For the first time in their history, criminal lawyers have gone on strike as courts sat empty on the morning of 6th January. The legal profession has taken aim at proposed cuts to legal aid funding, which they argue would not only see the profession suffer, but would also lead to a poorer quality of service for those that require criminal defence. Lawyers say that the £220m cuts would see their fees fall by as much as 30% while reducing the availability of representation for defendants.
In April 2013, Justice Secretary Chris Grayling announced cuts to the civil legal aid bill that would eventually save a total of £320m. In order to further reduce the £2bn bill faced by taxpayers, Mr Grayling has also announced that he intends to cut £220m from the criminal legal aid bill too. While this would, in theory, save around a quarter of the legal aid bill, there are many proponents that argue the opposite.
Legal aid work is far from well paid for most lawyers. Falling crime rates means that there is less criminal legal aid work available for those lawyers that do choose this path. Fees have barely risen since the 1990s, either, and this combination means that fewer and fewer bright your legal minds will consider criminal law for their future, especially when met with 17.5% cuts to most legal aid fees.

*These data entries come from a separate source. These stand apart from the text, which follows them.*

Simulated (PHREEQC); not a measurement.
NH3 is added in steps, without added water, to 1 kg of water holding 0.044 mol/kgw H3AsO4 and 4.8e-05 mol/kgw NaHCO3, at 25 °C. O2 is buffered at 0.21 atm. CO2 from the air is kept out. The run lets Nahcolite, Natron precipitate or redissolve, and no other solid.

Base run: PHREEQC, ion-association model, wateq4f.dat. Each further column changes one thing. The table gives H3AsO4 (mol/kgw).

Barristers also argue that the move will see the public suffer. Fewer barristers means less choice for defendants, and it could be argued that the best minds would have moved to more lucrative fields. Eventually, it is likely that defendants will be left with barristers and solicitors that are still in training, and will be forced to opt for one of only a small number of possible barristers.
The Criminal Bar Association said that the strikes, which took place across cities around England and Wales, had occurred as anger within the industry was at a boiling point. The main protest took place at Southwark Crown Court but courts in Manchester, Leeds, Liverpool, Birmingham, Newcastle, Cardiff, and other cities across the country were also left empty.